What lies beneath this ancient plate that no one has looked inside for nearly a million, well 40, years?
A while ago, the Snail bought a 1970s’ vintage Bernina sewing machine, which is way too scary for me to use but that she drives without a care in the world, not knowing that it is clearly haunted by the ghost of a, well, suffice it to say, a ghost. The other morning, just as the sun was rising*, that ghost manifested itself.
The sewing machine just started sewing. On its own. No one around.
For one such as I, who is terrified of these electric sewing machines (or crazy-electron-using-thread-knotting hell-machines as I call them), it was only after more than the usual number of tots of rum for breakfast that I was told the awful truth: this is a known fault and it really is simple to fix.
Calling the issue a “fault” is unfair. Bernina machines are built to last forever, presumably so that when they inevitably acquire the machine equivalent of a soul at some point, they can take over the Universe. Anyway, brushing away the image of a walking foot being chancellor of the exchequer for a moment, there is a capacitor (I’ll explain in a bit) in the foot pedal controller thingy** which is manufactured such that it has a lifetime of around just 30 to 40 years. Imagine that! Imagine a mobile phone built to last more than a quarter of a century! Nope, me neither (<goes off for a quiet internal monologue-type rant>).
OK, what in blogging hell is a capacitor, I hear you cry (or is that my internal monologue too?). Well, it is a thing that stores electricity for a bit and then discharges it, so it effectively smooths out ripples in the water-like flow of electricity (if electricity flowed like water. Which it doesn’t.). Here, I think it just makes the speed of the motor smoother as you use the pedal. This type of capacitor uses a layer of paper and a layer of metal to produce the desired effect. After 40 years, the paper has broken down (much as I did when I was 40), so the two ends are essentially connected and the whole thing passes electricity all the time, irrespective of where the pedal is and whether there is actually a human operator present. This machine is a whisker away from ticking that box that says “I am not a robot” and getting away with it.
Fixing the capacitor is, in theory easy, provided you have the right replacement capacitor. Now, you can buy ones specifically for such pedals OR you can use a light bulb, obvs.
As I have ranted on about before explained before (here), modern energy efficient light bulbs (the compact fluorescent and LED kinds) have some electronics in to make them work. When the light-making bit stops making light, all the electronic components are destined to be, at best, melted down, at worst, left in landfill. Whether energy efficient bulbs (CFs or LEDs) are better overall for the environment is a whole other rant for another day. For this day, such a circuit board was recovered and a suitable capacitor – right capacitance value, size and voltage rating – was rescued from a melty/landfill future to live its life in the volume***, I mean, speed pedal of a sewing machine. I bet its what that capacitor grew up wanting to do.

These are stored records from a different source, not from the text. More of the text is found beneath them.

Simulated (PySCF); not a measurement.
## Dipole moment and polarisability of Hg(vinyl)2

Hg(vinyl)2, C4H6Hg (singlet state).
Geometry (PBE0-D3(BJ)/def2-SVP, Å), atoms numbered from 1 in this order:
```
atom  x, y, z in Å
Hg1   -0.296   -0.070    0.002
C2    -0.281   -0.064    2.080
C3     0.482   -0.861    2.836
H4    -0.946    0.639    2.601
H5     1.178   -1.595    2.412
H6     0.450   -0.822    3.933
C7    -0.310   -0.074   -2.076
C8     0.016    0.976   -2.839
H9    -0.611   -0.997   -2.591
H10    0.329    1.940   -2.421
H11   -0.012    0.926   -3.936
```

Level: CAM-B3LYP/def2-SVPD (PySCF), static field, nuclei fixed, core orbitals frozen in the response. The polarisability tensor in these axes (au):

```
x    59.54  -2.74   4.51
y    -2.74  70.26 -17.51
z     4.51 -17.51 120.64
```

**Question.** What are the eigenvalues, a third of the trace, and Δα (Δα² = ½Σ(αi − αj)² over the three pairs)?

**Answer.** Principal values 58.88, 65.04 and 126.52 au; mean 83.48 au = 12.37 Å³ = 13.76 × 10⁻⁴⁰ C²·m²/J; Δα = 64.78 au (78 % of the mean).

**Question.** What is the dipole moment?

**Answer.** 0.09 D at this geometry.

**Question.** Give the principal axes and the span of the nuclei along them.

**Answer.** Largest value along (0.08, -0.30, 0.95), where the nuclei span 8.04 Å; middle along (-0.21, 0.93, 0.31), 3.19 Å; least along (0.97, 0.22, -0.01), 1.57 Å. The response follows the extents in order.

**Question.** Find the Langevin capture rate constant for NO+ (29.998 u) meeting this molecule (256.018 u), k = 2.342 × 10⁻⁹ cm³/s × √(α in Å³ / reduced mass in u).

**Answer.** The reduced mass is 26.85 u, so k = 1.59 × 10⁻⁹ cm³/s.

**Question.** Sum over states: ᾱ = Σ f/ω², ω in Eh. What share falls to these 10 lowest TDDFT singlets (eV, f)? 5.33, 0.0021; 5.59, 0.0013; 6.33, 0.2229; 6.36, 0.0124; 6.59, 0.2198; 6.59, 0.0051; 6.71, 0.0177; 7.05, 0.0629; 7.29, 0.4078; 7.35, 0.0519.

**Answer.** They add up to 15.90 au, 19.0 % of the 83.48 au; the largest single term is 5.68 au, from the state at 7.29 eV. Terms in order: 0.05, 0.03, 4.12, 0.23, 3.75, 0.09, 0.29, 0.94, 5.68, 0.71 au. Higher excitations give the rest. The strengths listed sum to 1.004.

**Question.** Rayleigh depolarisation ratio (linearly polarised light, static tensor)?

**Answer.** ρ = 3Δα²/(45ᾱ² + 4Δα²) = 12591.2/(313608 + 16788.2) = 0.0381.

After 40+ years of loyal service, this capacitor has gone all gooey on us

473K400? But you don’t look a day over 25…
I assumed that it would take me ages to scavenge a new component, but a bit of an old CF bulb was lying on my workbench, actually on top of the junk, er, useful things that live there. And you know what? That brown sweet-looking thing marked 473K400 was perfect – being, as it is, a 0.047 microfarad 400 volt capacitor and not a piece of gone-off strawberry chewing gum. The original capacitor was also not a piece of gone-off strawberry chewing gum but was, in fact, a 0.05 microfarad 250 volt capacitor. Happy days, if you are a nerdy electronics geek like me.

New capacitor, ready for 30 years’ service
As you can see, the new capacitor is much smaller than the old one and rated at 400 volts rather than 250, which means it should be even better! Whether it will last longer, I wouldn’t like to say. Ask me in 30 years…

Help! There’s a bee using the sewing machine!
oOo
* Apart from the implicit plagiarism of song lyrics, the sun did not so much rise as hide behind the rain the whole day.
** Sorry, being technical again.
*** Oops, I play electric guitar and am way more used to volume pedals.